Although significant in latest technologies and innovations, artificial neural networks are not a new invention. The first artificial neural networks are often accredited to Warren McCulloch and Walter Pitts. In 1943, McCulloch and Pitts used an electrical circuit to recreate the function of neurons in the human brain. They had thus created a computational model for neural networks based on algorithms known as Threshold Logic. In the 2000s, increased available computing power, the use of GPUs, and distributed computing helped to successfully overcome challenges in training neural networks. Artificial neural networks were deployed on a large scale, specifically in image and visual recognition problems, which we now know of as deep learning.

The Underlying Principle of Neural Networks

An artificial neural network consists of dozens to millions of artificial neurons (called processing units or nodes) arranged in a series of layers. Each node connects to other nodes via links. Each of those links has a specific weight that determines the strength of one node’s influence on the other. The node takes these into account and computes the weighted sum (weights w) of its inputs (X) and a bias (b). It then applies an activation function (φ) and passes the result on to the next node.

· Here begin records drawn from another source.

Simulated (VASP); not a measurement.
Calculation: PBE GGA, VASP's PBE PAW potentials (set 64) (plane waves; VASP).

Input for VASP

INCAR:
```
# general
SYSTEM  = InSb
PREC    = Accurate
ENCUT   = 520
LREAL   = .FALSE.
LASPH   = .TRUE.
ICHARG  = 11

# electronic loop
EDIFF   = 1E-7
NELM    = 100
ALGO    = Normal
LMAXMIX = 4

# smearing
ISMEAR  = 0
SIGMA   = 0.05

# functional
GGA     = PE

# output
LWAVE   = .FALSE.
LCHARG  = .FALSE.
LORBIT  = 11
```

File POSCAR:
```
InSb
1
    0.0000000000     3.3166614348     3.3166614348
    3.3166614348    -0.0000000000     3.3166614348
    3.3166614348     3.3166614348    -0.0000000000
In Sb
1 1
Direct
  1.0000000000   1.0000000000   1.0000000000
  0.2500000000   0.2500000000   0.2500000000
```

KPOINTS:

The purpose of the activation function is to introduce non-linearity. Commonly used methods include the sigmoid (scale sum to range between 0 and 1) and ReLU (Rectified Linear Unit, max(0, x)) activation functions.

The other term besides the weighted sum is the bias, which is similar to the constant in a linear function (y = ax + b). It allows an additional shift of the weighted sum. 

Schematic depiction of a single neuron in an artificial neural network. It shows how a neuron combines the inputs X to generate the output Y.

Network Layers

Within an artificial neural network, nodes are arranged in multiple layers. We distinguish between the input layer, hidden layers, and the output layer.

Nodes in the input layer receive input but don’t perform any computation. Hidden nodes on the other hand receive information from previous layers, perform computations, and pass their outputs on to the output layer. Lastly, the output layer nodes perform the final computation and determine the network’s output. With deep neural networks therefore, the “deep” refers to the number of layers in the network.

Schematic illustration of an artificial neural network with three layers (input, hidden, and output layer). It generates an output Y based on input X.

The output layer’s activation function determines the model type (e.g. linear for a regression model, softmax for classification). In a fully connected network, each neuron connects to all neurons from the previous layer. That’s not the case with a convolutional neural network (see below).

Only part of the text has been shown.